Project: House Burch
Architects: THOSE Architects
Lead Architects: Simon Addinall, Ben Mitchell – Directors, THOSE Architects
Other Participants: Alex Bennett Design (styling), Annie Edwards, Luke Hallaways (architects)
Location: Byron Bay, Australia
Area 285.0 m2
Project Year 2018
Photographer: Luc Remond
Designing for the realities of a sub tropical climate – with its harsh sunlight, summer heat and oppressive humidity, winter chills, damp, corrosive air borne salt, high rainfall and occasional tropical storms and fierce winds– requires a deep understanding of the micro climate and the landscape, and how both can be used to create an efficient, functional and delightful place to live.
This new family house in Australia’s Byron Bay, designed by THOSE architects for a young family with their clan of young children, demonstrates how climate can be harnessed to best effect. Distinctly different in form and structure from the local beachside architectural vernacular, its design turns climate challenges to advantage, creating a light filled, generous home that stays cool in the summer and warm in the winter, encourages sea breezes to flow through, and connects every room to the outside, either visually or functionally, or both.
Here, the architects have achieved this by turning the floor plate on its side, opening it to the north and connecting all spaces via a large courtyard that joins old and new parts of the House Burch, and links all internal spaces to the outside. Lush indoor plants and a palette of natural materials further blur the boundaries between inside and outside, and transcend the essentially suburban character of the site.
The site is typical of the area, both relatively long and narrow measuring 16m X 40m, with a East/West orientation. Being this close to the beach means it benefits from the cooling NE sea breezes in summer. The architects decided to retain the original house, which was poorly designed but solidly built, for use as children’s rooms and service areas. To the rear hey added a new two-storey volume, mostly hidden from the street behind the original House Burch.
A generous courtyard acts as the “connector” for the whole house – all spaces open onto or access it. Overall, the house is modest in size, and contains only what is needed – no excess.
It has been designed using passive environmental design principles. Additional courtyard spaces are created on the eastern and western edges of the house, providing spaces where the summer sun can be avoided throughout the day. Large sliding doors invite the outside in, enabling inside/outside use of the home through the long warm summers. Openings are limited, and used only where needed – generally to capture breezes or frame views. Deep reveals provide sun and weather protection.

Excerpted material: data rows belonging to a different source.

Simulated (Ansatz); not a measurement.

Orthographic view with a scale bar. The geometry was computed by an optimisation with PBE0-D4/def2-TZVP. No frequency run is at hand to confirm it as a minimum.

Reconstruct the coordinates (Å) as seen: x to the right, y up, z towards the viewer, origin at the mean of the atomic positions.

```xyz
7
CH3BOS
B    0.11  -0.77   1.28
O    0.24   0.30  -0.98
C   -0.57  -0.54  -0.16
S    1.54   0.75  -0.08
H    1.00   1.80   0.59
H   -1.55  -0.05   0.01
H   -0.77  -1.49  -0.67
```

Brick was chosen to reference the original dwelling, with surface treatment of the bricks used to define old from new. Robust materials are used, designed to withstand young family life and the harsh coastal climate, particularly salt. Limestone paving references the sandy beaches and provides a soft surface to walk on. The hard exterior surfaces are softened internally through timber joinery, linen curtains and soft neutral tones. Furniture and fittings are mainly sourced from Australian and local artisans and suppliers.